API keys let scripts, tools, and services authenticate against your organization's resources without a human logging in. Use them for CI/CD pipelines, infrastructure-as-code (like Terraform), monitoring agents, and anything else that needs to call the portal programmatically.
Keys belong to the organization, not to you personally. Anyone authenticating with the key acts on the organization, limited to whatever scopes you grant.
Before you start
- API key creation is gated by role:
- Owners and Admins can create any key.
- Billing members can only create keys with the Billing scope.
- Technical (Member) role can only create resource scopes (VPS, BGP, Transit).
- Read-only members can't create keys at all.
- Each organization can have up to 10 active keys at a time. If you're at the cap, deactivate or delete an unused one to free a slot.
- The key value is shown exactly once at creation time. You have to copy it before closing the dialog - there is no way to see it again afterward.
- Have a place to paste the key value ready before you start (your password manager, your CI's secret variables, etc.).
1. Open the API Keys page
In the sidebar on the left, find the API Keys link under your organization, and click it.

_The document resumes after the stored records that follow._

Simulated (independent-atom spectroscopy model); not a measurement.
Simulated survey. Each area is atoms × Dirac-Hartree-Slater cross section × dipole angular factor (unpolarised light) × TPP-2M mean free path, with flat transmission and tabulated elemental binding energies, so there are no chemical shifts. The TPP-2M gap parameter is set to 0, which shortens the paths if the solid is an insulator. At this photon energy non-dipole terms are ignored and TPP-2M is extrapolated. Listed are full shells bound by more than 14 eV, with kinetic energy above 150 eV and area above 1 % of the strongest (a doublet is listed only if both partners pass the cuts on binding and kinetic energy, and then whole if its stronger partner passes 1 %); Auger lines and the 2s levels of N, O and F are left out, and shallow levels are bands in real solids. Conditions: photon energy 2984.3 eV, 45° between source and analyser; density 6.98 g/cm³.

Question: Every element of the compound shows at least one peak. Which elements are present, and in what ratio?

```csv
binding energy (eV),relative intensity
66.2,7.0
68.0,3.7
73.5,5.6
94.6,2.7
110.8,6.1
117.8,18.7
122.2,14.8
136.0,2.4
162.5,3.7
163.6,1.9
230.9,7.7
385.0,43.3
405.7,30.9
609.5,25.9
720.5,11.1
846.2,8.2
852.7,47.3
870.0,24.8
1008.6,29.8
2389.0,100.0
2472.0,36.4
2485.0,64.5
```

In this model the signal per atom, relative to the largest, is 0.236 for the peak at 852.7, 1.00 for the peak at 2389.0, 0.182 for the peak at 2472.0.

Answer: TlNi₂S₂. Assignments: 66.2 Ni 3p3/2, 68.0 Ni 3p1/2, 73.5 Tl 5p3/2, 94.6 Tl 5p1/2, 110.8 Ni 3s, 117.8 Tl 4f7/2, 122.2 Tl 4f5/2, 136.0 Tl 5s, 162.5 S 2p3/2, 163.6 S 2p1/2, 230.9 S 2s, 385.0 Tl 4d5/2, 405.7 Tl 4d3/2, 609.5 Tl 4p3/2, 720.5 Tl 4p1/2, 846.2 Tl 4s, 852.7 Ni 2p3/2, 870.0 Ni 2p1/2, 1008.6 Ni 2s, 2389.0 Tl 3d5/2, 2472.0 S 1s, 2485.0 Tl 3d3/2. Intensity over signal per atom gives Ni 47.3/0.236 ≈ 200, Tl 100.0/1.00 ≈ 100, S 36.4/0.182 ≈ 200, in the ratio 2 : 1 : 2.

You'll see a list of existing keys (if any), with each row showing the key's scopes, IP allowlist status, last-used time, and who created it. In the top right of the page there's the New API key button, and below the list there are panels for Interactive Docs and the Base URL.
2. Start a new key
- Click New API key in the top right of the page.
- The New API Key dialog opens.
3. Name the key
In the Key name field, type something descriptive - CI/CD pipeline, Datadog monitor, Terraform main, Backup script.
The name shows up in:
- The API Keys list.
- Audit log entries every time the key is used.
- The "this key was created" email that goes out to admins.
Make it specific enough that, six months from now, you'll know exactly what it does and whether you can safely revoke it.
4. Pick scopes
Scopes are what the key is allowed to do. They're grouped by area:
- VPS: Read (list servers, see stats, IPs, graphs) plus seven write sub-scopes for Power, Reinstall, Resize, Network, Block storage, Settings, and Cancel.
- Billing: Read invoices, balance, credits.
- BGP: Read peers and ASNs, plus Write to mutate peers and route policy.
- Transit: Read services, usage graphs, port data.
How to interact with the section:
- Click a group header (like "VPS") to toggle every scope in that group at once. Good for "give it all VPS access" cases.
- Click the chevron on the right of a group to expand it and pick individual sub-scopes.
- Read scopes have a grey badge. Write scopes are tinted to signal their blast radius - the more dangerous the action, the more obvious the visual.
A few rules to keep in mind:
- Pick the minimum. Only check the scopes the key actually needs. The fewer scopes, the smaller the damage if the key ever leaks.
- Non-admin members can't mix billing and resource scopes in the same key. If you need both areas, make two separate keys.
5. (Optional) Lock the key to specific IPs
In the IP allowlist field, you can paste a comma-separated list of IPs or CIDR ranges. The portal will reject requests using this key from any other address - even if the key value is correct.
Example: 203.0.113.0/24, 198.51.100.1
- Leave the field blank to allow requests from any IP.
- You can edit this list later from the same edit dialog without changing the key value.
This is one of the strongest things you can do to harden a key.
6. (Optional) Set an expiry date
In the Expiry field, pick a date. The key automatically stops working at midnight UTC on that date.
- Leave it blank if you want the key to be valid forever (or until you delete it manually).
- For short-lived CI tokens or contractor access, an expiry is a smart safety net - it auto-revokes itself if the cleanup step ever gets forgotten.
7. Create the key and copy the value
- Click Create Key at the bottom of the dialog.
- The dialog flips to a success state showing the actual key value, which starts with sk_….
- Read the notice carefully: This key will not be shown again. Copy it now. That's literal. Once you close this panel, the raw key value is gone. The portal stores a hash for verification, but the original string is unrecoverable.
- Click the key value (or the Copy button) to copy it to your clipboard.
- Paste it immediately into your secret store:
- Your password manager.
- Your CI provider's secret variables (GitHub Actions, GitLab CI, CircleCI, etc.).
- Your .env file (and make sure that file is in .gitignore).
- Wherever the consuming service reads it from.
- Click Done to close the dialog.
Using the key
Send the key in the X-API-Key request header against the portal's base URL (shown on the API Keys page):
X-API-Key: sk_…your_key…
For a live, interactive view of every endpoint, request shape, and response, click Interactive Docs at the top of the API Keys page. It opens the live OpenAPI browser where you can try requests with your key.
What changes from here
- The key shows up in the API Keys list with a green Active badge, the scope tags you picked, an IP locked badge if applicable, and Never used until its first real request.
- Every request the key makes is recorded in the Activity tab on the API Keys page (visible to owners and admins).
- A confirmation email goes to you, plus the organization's owners, admins, and billing recipients, so any new key creation gets noticed.